Legal “disconnection” from Spain to start only after a ‘Yes’ victory, says CUP

The laws for “disconnecting” Catalonia from Spain will not become effective unless the ‘Yes’ to independence wins the 2017 referendum. The spokesman of radical left pro-independence CUP’s national secretariat, Quim Arrufat, said in an interview with the Catalan News Agency that “no step forward will be made unless it is supported through the ballot boxes”. According to Arrufat, all the disconnection laws (the Legal Transition, the Catalan Tax Office and the Social Security System regulations) will have a clause that will impede them from entering into force if the ‘No’ to independence achieves a majority in the referendum. The politician focused on the legal transition law, which foresees the process for the Autonomous Community of Catalonia to become an independent state. He specified that the regulation will be applied in two steps, as part of the law will have to become effective before the referendum in order to call it even if the Spanish Government blocks it. The other clauses would only come into force in case of a pro-independence majority in the referendum.
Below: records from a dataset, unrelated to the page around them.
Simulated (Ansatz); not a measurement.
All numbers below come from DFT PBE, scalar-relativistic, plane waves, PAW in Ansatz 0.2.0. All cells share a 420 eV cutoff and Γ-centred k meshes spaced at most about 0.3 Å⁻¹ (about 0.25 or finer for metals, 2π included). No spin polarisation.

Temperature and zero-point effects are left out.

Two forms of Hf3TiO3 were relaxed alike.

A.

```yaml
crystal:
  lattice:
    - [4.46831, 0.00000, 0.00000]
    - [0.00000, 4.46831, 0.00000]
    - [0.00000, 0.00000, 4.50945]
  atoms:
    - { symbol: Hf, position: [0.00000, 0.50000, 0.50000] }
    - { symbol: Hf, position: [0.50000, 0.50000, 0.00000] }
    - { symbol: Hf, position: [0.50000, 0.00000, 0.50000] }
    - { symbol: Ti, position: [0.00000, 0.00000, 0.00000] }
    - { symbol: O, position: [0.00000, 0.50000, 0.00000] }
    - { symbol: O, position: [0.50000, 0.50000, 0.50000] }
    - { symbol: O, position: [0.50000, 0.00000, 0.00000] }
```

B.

The spokesman of radical left pro-independence CUP’s national secretariat, Quim Arrufat, during an interview to the CNA (by ACN)
The spokesman of radical left pro-independence CUP’s national secretariat, Quim Arrufat, during an interview to the CNA (by ACN) / ACN

ACN

December 2, 2016 06:44 PM

Barcelona (CNA).-The spokesman of radical left pro-independence CUP’s national secretariat, Quim Arrufat, explained that the laws to start the disconnection from Spain will not enter into force unless the independence option wins the referendum in 2017.  In an interview with the Catalan News Agency, he referred to the three laws that establish the necessary framework for the disconnection process: one on social measures, a second on the Catalan tax office and a third on the legal transition. Regarding the legal transition law, which regulates the conversion of the Autonomous Community into an independent state, Arrufat explained that it will be applied in two steps. In the first phase only the aspects that allow the Catalan Government to carry out the referendum will become effective. The other clauses of the law will only come into force in case of a pro-independence majority in the referendum. “No step forward will be made, unless it is supported through the ballot boxes”, he claimed. 


These two steps of the process will be reflected on paper with an additional provision in the law that will impede making the disconnection effective unless the referendum shows a majority for independence. This clause will also exist in the laws for the creation of the Catalan Agency for Social Protection and the Catalan Tax Office. The aim is to make the transition from one reality to another with “maximum legal certainty” and avoid situations where citizens do not know to which administration they have to pay taxes or address their queries. “This cannot happen, it would be absurd. We must ensure that everything happens with legal certainty”, he concluded.

Arrufat explained that the two main pro-independence forces in the Parliament, cross-party list ‘Junts Pel Sí’ (JxSí) and CUP, are working to reduce the time between the adoption of the laws and the celebration of the referendum. Thus, avoiding a likely intervention from the Spanish Government.

In the Debate on General Policy last October, the Catalan President, Carles Puigdemont, set the timetable for the roadmap towards independence. According to it, the laws to start the disconnection have to be passed by the Catalan Parliament in late July 2017. The referendum, on the other hand, is scheduled for the second half of September. In this vein, Arrufat urged a shortening of the time between the two events in order to reduce “to a minimum” the chances for Spain’s intervention.

31st of December, the deadline for finishing the text on the legal transition 

JxSí and CUP are debating weekly the text of the legal transition. Negotiations, according to Arrufat, are moving “in the right direction” and the text will be finished by the 31st of December. 

The law must specify “everything that the country needs to transfer at a legal level, what it needs to abolish and what it must create”, the politician explained. Although the Parliament counts on specific commissions to debate the three laws of disconnection, Arrufat justified bilateral negotiations with JxSí alleging the “permanent boycott” of other parties who do not want the rules to go ahead.  

Differences with the 9-N symbolic vote  

The main difference between the referendum in 2017 and the 9-N symbolic vote in 2014 is that this time the Catalan Government has already built the republic, through norms, and the referendum is the instrument for validating the laws already passed, Arrufat explained. “It is not a desideratum of people’s views in order to start working on the construction of a republic, because the laws of disconnection already set the basis of the new republic”, he argued. If the 'No' side won the referendum on independence, the laws would be stopped and Catalonia would return to the initial status quo: an “intervened Autonomous Community”, he said.